And we had this aha moment that
we could actually take pg_quack

pretty seriously and do it for
real in collaboration with folks

that know a whole lot about DuckDB.

You know, we're Postgres guys by
background mostly.

So not to get too far ahead, but
we decided to build pg_duckdb

for real as a production-grade
extension together with the folks

over at DuckDB Labs, the creators
of DuckDB, which is Hannes

and Mark, as well as the folks
at MotherDuck, like Jelte.

So we've been working together
with them on it, oh, for at least

last 6, 7 months now.

Michael: Yeah, super cool.

And I saw a few other organizations
mentioned as well.

How do they all fit in?

Joe: Yeah, so this is open source,
it's an MIT licensed extension.

So for folks that want to participate,
or can see pg_duckdb being

really helpful in their use cases,
they can either tell us directly

what they'd like to add or open
a PR or open issues.

I mean, certainly there are a good
number of those as the project

is currently in beta.

So be gentle with it, but also
tell us the things that could

be improved on.

One of the things that was surprising
to me was the immediate reaction

that we saw to how DuckDB could
be useful to accelerating analytics

queries in Postgres.

And there are a lot of organizations
that went.

Oh, yes, okay.

We want to support this we want
to get involved.

So that's probably some of the
names you were seeing

Michael: Yeah, I think I saw was
it Neon and Microsoft maybe

some others as well.

Joe: Yeah, there's a whole range
of folks that

are interested in us moving this
forward, and they're providing

either direct or indirect support
for the project.

Michael: Yes.

Jota, from your side, what are
you...

I should mention both of your thoughts
on this, but what are

you seeing early users most excited
about?

Like what features are they most
keen to see added or improved?

Jelte: I think one of the big things
is that you can sort of read

Parquet files or read CSV files
from blob storage, like from

S3 or from Azure or from all the
big clouds, basically in Cloudflare

as well.

And I think that's a big feature that people are very interested

in.

And I mean, there's so many open issues of people wanting a specific

thing that it's hard to pick 1 that's the thing people want.
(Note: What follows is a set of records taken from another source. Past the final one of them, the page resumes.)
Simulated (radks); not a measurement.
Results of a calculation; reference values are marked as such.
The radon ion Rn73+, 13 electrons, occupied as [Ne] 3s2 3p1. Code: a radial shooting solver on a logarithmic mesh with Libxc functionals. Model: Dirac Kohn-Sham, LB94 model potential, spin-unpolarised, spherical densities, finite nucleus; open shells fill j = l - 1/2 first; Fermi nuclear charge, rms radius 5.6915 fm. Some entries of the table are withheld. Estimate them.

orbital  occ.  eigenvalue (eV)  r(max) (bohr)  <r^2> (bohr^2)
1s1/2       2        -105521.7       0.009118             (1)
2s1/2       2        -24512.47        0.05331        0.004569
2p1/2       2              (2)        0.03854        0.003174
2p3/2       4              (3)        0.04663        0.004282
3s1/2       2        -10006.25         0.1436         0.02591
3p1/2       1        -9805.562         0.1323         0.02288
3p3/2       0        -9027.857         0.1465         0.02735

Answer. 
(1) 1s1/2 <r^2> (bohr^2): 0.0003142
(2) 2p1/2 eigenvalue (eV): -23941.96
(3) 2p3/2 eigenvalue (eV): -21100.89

But 1 that has come up a few times is support for spatial stuff,

like PostGIS things.

And that works slightly different in DuckDB so we haven't started

on that we're first sort of building a bit more the base but

that's definitely 1 of the things that 1 of the features that

comes up like people wanting to do spatial and let's do spatial

data basically.

Yeah.

But that's not supported right now.

Nikolay: Yeah.

So, 1 of the biggest features is that data can be on, I mean,

it's not a feature, it's like a requirement here.

Data is on object storage like S3, right?

In Parquet format, file format, for example, and it's already

column store.

But like, I mean, it's unlike Postgres, right?

But this sounds like, I remember some attempts to have access

to Parquet files on object storage as extension before pg_duckdb,

right?

And it's also like It could be done in FDW way, foreign data

wrapper way.

I think some SQL interface over those files and that's it.

But DuckDB is like bringing something else.

I've never tried myself, but I've heard many opinions about very

good performance.

Right?

Jelte: Yeah, yeah.

So, that's 1 of the big differences between pg_duckdb and some

of the other foreign data wrapper based ones.

Is that we sort of flip it around a bit, instead of saying like,

oh, this table is stored somewhere else.

We'll read that using DuckDB or something, or something else.

Like, instead We're saying like, okay, we push the whole query,

we put it in DuckDB, and then let DuckDB read the Postgres data.

So the Postgres sort of becomes a foreign data wrapper, kind

of inside DuckDB.

Does that make sense?

So it's more like a query stealing approach, is what Mario from

Hydra, 1 of the developers there, called it.

It's like, instead of letting the Postgres execution engine do

a lot of things, it's like, we don't want the Postgres execution

engine to do a lot of things because the DuckDB execution engine

is much better for these analytic stuff, like the sorting and

the grouping and stuff like that that are joining.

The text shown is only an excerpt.